Create torrent hash info

2.1k views Asked by At

how do I generate torrent hash info on torrent files.

I have been taking a look on this example: How to calculate the hash value of a torrent using Java and am trying to convert it to C++. This is the code I have so far:

void At::ReadTorrent::TorrentParser::create_hash(std::string torrentstub)
{
    std::string info;
    int counter = 0;

    while(info.find("4:info") == -1)
    {
        info.push_back(torrentstub[counter]);
        counter++;
    }

    unsigned char array[torrentstub.size()];
    int test = 0;

    for(int data; (data = torrentstub[counter]) > -1;)
    {
         array[test++] = data;
         counter++;
    }
    std::cout << array << std::endl;

    //SHA-1 some value here to generate the hash.
}

The torrentstub parameter is the torrent file represented as a string. As far as I understand I have to get the information that is coming after 4:info. This works okay I think, for example:

d6:lengthi2847431620e4:name8:filename12:piece lengthi1143252e6:pieces50264

After this there is only information that I can't read, I guess this is some binary data?

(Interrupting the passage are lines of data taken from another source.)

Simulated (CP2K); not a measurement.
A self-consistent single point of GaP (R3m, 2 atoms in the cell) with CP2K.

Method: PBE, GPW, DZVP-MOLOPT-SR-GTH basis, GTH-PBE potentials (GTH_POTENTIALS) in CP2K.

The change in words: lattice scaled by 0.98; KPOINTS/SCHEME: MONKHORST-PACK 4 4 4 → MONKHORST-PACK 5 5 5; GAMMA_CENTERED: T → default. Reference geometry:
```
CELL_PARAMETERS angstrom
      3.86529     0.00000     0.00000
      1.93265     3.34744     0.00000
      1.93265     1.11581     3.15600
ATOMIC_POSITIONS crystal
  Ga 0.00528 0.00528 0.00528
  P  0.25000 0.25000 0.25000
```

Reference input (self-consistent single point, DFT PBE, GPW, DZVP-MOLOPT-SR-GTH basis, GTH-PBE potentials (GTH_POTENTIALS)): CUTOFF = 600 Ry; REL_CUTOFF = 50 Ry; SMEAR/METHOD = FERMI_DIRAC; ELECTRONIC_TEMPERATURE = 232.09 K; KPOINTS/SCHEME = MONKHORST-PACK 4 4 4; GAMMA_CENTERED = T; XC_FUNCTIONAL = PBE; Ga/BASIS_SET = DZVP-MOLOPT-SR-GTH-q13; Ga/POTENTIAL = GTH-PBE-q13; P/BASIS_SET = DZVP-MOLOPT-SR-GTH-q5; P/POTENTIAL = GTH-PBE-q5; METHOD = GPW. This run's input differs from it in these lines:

So my question actually boils down to be: Is the information that should be hashed everything that comes after 4:info, and where should I stop collecting data for the hash?

2

There are 2 answers

0
Not Submitted On BEST ANSWER

The sample code you based this seems to assume the info key is the last thing in the torrent file (it may not be, so read the entire answer to get the whole story). As such, it would cover the remainder of the file (minus 1 byte) starting at the byte following ":info". You would see something like "...:infod6:length...". The SHA1 starts with "d6:length..." and goes to the end of the file minus 1 byte (last byte, usually 'e', is not included).

For example, if the torrent file is 43125 bytes and ":info" starts at offset 362, then the SHA data starts at offset 367 and continues to offset 43123 (that is, it's 42757 bytes).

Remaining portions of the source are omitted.